Let me start with the bottom line and then tell you how I got there: I can’t agree with the US President, Mr Barack Obama’s decision to escalate in Afghanistan. I’d prefer a minimalist approach, working with tribal leaders the way we did to overthrow the Taliban regime in the first place. Given our need for nation-building at home right now, I am ready to live with a little less security and a little-less-perfect Afghanistan.
I recognise that there are legitimate arguments on the other side. At a lunch on Tuesday for opinion writers, the President lucidly argued that opting for a surge now to help Afghans rebuild their Army and state into something decent — to win the allegiance of the Afghan people — offered the only hope of creating an “inflection point”, a game changer, to bring long-term stability to that region. May it be so. What makes me wary about this plan is how many moving parts there are — Afghans, Pakistanis and North Atlantic Treaty Organisation allies all have to behave forever differently for this to work.

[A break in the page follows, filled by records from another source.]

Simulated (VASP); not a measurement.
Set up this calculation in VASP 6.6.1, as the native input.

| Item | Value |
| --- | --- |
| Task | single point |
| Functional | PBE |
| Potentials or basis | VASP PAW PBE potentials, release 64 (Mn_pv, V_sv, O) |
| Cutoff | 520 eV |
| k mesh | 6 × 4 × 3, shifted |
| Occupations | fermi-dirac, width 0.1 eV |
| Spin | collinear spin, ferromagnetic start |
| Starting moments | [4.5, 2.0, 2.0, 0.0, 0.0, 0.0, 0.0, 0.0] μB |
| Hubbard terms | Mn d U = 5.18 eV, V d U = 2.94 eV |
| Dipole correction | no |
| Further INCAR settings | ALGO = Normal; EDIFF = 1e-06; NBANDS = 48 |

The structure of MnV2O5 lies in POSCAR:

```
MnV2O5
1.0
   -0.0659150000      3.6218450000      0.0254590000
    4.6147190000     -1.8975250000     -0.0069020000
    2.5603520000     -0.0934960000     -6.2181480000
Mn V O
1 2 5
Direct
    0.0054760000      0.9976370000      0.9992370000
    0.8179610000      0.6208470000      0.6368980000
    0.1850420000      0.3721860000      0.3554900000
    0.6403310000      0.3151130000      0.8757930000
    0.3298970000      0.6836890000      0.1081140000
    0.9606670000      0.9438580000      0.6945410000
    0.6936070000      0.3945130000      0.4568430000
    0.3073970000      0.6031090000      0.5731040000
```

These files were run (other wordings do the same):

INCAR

But here is the broader context in which I assess all this: My own foreign policy thinking since 9/11 has been based on four pillars:
l The Warren Buffett principle: Everything I’ve ever gotten in life is largely due to the fact that I was born in this country, America, at this time with these opportunities for its citizens. It is the primary obligation of our generation to turn over a similar America to our kids.